At least 18,000 Texas mail-in votes were rejected in the first election under new GOP voting rules

The GOP voter suppression bill is working. I could have voted using a mail in ballot in 2020 and did not. I did not trust the new law and refrained from using vote by mail for the primary and will not consider vote by mail for the general election




Thousands of Texans who attempted to vote by mail in the March primary were disenfranchised in the state's first election conducted under a new Republican voting law. The state’s largest counties saw a significant spike in the rates of rejected mail-in ballots, most because they did not meet the new, stricter ID requirements.

Local ballot review boards met this week to finalize mail-in ballot rejections, throwing out 18,742 mail-in ballots in just 16 of the state’s 20 counties with the most registered voters. That includes Harris County, the state's largest county, where 6,919 ballots were scrapped — all but 31 of them because of the new ID requirements. The final statewide count for rejected ballots is still unknown; counties are still reporting numbers to the Texas secretary of state’s office.

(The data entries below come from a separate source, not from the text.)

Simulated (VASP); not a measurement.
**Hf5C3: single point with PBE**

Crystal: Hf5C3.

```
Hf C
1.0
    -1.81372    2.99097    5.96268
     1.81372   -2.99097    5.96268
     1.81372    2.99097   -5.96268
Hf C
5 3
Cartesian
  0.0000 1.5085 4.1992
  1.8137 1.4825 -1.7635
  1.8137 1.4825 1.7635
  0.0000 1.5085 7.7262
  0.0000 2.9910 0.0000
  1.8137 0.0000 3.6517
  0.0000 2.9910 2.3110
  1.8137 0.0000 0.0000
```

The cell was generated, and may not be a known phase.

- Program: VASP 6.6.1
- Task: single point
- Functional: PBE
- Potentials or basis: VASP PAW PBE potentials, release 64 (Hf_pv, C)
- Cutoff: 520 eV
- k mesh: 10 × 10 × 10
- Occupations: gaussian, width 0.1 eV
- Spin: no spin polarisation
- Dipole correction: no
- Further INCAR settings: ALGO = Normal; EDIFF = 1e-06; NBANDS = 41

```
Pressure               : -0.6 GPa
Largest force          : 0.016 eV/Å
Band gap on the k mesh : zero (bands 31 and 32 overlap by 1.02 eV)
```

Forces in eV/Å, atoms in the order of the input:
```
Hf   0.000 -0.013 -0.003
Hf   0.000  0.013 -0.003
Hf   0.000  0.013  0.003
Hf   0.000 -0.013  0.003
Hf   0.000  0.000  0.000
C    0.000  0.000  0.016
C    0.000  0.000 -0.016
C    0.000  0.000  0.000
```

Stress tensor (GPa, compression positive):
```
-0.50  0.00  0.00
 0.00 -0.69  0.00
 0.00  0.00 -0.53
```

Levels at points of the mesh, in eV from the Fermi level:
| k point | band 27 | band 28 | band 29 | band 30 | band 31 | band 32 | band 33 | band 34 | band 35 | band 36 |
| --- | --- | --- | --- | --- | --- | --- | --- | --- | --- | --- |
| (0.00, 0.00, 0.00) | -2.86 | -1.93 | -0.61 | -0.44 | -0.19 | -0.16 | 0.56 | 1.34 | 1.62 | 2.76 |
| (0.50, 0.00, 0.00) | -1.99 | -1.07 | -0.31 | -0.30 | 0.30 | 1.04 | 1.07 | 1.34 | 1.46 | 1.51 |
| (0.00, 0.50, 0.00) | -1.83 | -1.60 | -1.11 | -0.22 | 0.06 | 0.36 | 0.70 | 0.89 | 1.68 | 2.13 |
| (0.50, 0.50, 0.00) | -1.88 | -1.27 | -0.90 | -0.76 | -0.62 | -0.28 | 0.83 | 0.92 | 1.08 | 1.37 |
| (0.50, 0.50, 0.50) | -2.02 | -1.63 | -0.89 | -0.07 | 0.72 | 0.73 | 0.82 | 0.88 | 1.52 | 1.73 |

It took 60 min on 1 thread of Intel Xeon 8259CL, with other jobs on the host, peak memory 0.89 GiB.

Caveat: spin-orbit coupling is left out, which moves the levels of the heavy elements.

The rates of rejections range from 6% to nearly 22% in Bexar County, where almost 4,000 of the more than 18,000 people who returned mail-in ballots saw their votes discarded. In most cases, ballots were rejected for failing to comply with tighter voting rules enacted by Republicans last year that require voters to provide their driver’s license number or a partial Social Security number to vote by mail, according to rejection data collected by The Texas Tribune. A few counties’ rejection rates also included ballots that arrived past the voting deadline, but problems with the new ID requirements were the overwhelming cause for not accepting votes.

The impact of the ID requirements was particularly pronounced in several larger counties, including Harris and Bexar. Votes lost to the ID rules accounted for 99.6% of rejections in Harris County, which reported an overall rejection rate of roughly 19% among ballots that were received in time. By contrast, the county's rejection rate in the 2018 primary was .3%.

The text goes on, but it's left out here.